I want to talk today about EGR cooler failure in a 6.7L and compare the system to the 6.4L. This is an EGR cooler in a 6.7 that is clogged on one side so there is no flow through. This particular engine behind me (6.4L), for comparison purposes, came from an ambulance with 120,000 hard miles on it and almost 2,500 hours of idle time.
The 6.7L has a cooler on the EGR system where the exhaust cools down in a cooler before it goes into the intake. Exhaust gas recirculation (EGR) means that exhaust gas goes back and gets reintroduced into the intake and run through the engine and burnt one more time. It is the same idea as a gasoline motor. It reduces the nasty stuff that comes out of the tailpipe. On the 6.7 the intake comes from the outside instead of the exhaust manifold on a 6.4. What happens is it passes through the EGR valve first so that the EGR valve is on the hot end which keeps the EGR valve on a 6.7 clean. But it goes through the one side of the EGR cooler and then out the other side so there is a cool side. The cool side of the EGR system regardless of whether the valve is on the beginning end or the back end is going to be the side that clogs.
The diesel engine doesn’t create heat like a gasoline engine. A diesel engine creates heat only when it is under loads. When it is idling, it is running very cold. If a diesel engine is not being pushed then it is not going to burn off these hydrocarbons especially with idle times like this where a truck will sit for 10, 12, 14 hours just idling. So you get this buildup inside. This is a common EGR clog.

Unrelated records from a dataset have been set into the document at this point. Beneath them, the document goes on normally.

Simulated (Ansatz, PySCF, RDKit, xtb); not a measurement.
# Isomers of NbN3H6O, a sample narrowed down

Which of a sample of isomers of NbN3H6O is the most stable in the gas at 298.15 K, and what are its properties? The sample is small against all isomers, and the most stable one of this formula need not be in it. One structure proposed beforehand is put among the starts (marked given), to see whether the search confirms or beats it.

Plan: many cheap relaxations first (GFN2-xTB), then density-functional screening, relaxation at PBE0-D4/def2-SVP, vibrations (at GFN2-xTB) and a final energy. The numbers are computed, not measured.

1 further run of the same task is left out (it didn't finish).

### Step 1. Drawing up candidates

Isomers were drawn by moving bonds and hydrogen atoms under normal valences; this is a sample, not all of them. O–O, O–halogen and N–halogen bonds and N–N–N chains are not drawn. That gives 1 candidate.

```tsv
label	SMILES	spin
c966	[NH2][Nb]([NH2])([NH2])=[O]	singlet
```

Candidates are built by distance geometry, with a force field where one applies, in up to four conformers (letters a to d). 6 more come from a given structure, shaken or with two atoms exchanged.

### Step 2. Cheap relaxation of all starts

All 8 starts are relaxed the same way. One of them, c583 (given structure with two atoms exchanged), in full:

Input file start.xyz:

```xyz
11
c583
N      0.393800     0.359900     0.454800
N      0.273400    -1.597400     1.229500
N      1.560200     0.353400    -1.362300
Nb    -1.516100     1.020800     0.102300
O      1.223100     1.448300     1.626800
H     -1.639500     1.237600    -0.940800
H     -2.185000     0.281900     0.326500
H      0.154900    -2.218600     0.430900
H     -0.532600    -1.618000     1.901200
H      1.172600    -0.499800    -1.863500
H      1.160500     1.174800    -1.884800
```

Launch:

You cannot stop coking in the EGR system due to idle. I don’t care what kind of design you have. It is impossible. Whether it is Chevrolet, Ford, Dodge, Cat, whatever, idle time will clog up the intake system. It is just a fact of life. However, the 6.7 is such an improvment over the 6.4, because the EGR valve is on the hot side of the 6.7 and all of the carbon gets burned off, it is very seldom a problem so that expensive component stays clean. On the 6.4 though, the EGR gases come in at the back of the lower EGR cooler and goes through the upper EGR cooler and the cold part is over by the valve. If the valves had been on the back side where it was hot, it wouldn’t have been a problem.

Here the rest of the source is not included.